John: That’s not a wealthy mentality.

Tom: It’s not a wealthy mentality. That’s a scarcity mentality. The only thing that can overcome scarcity in our life, and scarcity is a law of the universe. But the only thing that can overcome that is the law of abundance, prosperity, wellbeing, happiness, that Middle English word, wele, w-e-l-e. That is the contrast to the law of scarcity. And when we can really connect with that and focus on that then the law of scarcity doesn’t affect us as much.

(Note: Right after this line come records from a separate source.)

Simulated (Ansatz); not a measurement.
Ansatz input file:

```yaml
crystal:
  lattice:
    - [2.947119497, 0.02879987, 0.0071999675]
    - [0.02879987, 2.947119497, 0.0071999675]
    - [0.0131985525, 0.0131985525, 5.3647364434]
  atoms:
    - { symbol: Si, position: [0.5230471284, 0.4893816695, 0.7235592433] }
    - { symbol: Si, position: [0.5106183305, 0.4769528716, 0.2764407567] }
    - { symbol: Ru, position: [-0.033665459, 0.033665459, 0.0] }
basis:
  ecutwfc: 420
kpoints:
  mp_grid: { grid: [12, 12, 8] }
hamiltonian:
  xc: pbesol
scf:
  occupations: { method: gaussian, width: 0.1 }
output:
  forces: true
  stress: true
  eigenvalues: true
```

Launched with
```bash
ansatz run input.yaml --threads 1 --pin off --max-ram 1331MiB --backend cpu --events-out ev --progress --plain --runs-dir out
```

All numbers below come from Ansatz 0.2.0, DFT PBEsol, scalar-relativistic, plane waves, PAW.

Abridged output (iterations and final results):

John: That’s right. So, bringing this down to a more practical level, people who are building wealth in their lives right now, whether they’re doing it with their life insurance policies like many of our clients are so that they are building their wealth now and for the next generation. But what can they do to permeate their family values and make sure that those pass on to their children in a way where the legacy that they want to leave them someday is not going to destroy their kids or their grandkids.

Tom: There’s a story that Jesus told that I think about often, actually there’s two stories. One says that, you don’t put new wine in an old wine skin. If you do, the old skin is burst as the wine expands and you ruin both the skin and the wine. You put new wine into a new wine skin so that it can stretch and grow and mold according to how that skin is loose and pliable.

A lot of people want to have a lot more in their life whether its value of relationships, money, whatever it is, but they are not willing to change. And so, that’s an old wine skin mentality coming in and wanting something different and it’s not going to happen.

John: It’s going to break the old wine skin.

Tom: It’s going to break the old wine skin. The other story that Jesus talked about is He talked about how of the children of this age are more shrewd with the money that they manage than the children of light. And that they understand that sometimes you have to, and the story is in Luke 16 if you want to read it. But it’s about a servant who was going to lose his position and all of a sudden, he realized that he can cut his commissions, make his boss happy and keep his job.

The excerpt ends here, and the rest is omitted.